The contract should state whether improvements to excluded IP remain with the original owner, become project IP, or are licensed on agreed terms. Without that wording, both sides may claim the same development work.
4. Match the carve-out to third-party IP and open source use
A business cannot assign rights it does not own. If the work includes third-party software, stock assets, licensed fonts, external datasets, or open source components, the customer’s rights may be limited by those upstream terms.
This needs to be addressed explicitly. Otherwise, a customer may think it has full ownership when some parts can only be used under a separate licence or subject to compliance obligations.
The contract should identify:
- any third-party materials included in the deliverables
- whether those materials are excluded IP
- what licence terms apply to them
- who is responsible for obtaining permissions
- whether any open source conditions affect commercial use, disclosure, or distribution
5. Consider confidential information and know-how
Not every valuable asset is registered IP. Trade secrets, methods, formulas, internal workflows, customer selection criteria, and technical know-how may be some of the most important assets in the deal.

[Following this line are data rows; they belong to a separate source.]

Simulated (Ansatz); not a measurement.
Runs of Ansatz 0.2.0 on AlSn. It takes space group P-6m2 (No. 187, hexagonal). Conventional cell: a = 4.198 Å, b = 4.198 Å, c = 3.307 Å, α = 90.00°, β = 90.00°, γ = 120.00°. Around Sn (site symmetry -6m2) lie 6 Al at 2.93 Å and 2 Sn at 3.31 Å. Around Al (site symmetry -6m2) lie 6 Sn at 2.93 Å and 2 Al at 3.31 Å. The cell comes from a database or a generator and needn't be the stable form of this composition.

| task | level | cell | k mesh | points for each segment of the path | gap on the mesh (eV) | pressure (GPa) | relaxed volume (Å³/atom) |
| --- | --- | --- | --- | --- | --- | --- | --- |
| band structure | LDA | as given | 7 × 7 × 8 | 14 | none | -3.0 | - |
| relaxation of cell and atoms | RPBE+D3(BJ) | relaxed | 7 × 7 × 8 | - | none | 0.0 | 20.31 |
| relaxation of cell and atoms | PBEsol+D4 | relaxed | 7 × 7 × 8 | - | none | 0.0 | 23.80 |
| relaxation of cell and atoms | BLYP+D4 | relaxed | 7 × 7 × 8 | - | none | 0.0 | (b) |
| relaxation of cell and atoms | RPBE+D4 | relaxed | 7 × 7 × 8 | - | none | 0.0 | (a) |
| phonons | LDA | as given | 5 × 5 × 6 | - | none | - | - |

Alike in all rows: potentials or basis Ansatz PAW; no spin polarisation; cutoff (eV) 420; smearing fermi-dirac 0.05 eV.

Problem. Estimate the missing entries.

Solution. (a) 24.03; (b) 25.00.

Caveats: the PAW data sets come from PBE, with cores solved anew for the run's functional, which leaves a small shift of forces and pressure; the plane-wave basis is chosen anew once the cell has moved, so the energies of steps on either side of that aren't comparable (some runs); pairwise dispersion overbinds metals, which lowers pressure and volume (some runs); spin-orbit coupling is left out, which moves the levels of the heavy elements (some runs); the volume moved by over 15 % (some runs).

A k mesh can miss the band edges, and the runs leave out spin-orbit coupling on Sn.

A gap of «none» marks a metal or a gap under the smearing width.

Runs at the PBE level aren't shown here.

If you want those kept outside the transfer, the carve-out should sit alongside strong confidentiality wording. Otherwise, the parties may preserve ownership in theory but still disclose the material too widely in practice.
6. Check what happens on termination
Termination wording often exposes whether the IP position has really been thought through. If the relationship ends early, who can keep using the deliverables, and on what basis?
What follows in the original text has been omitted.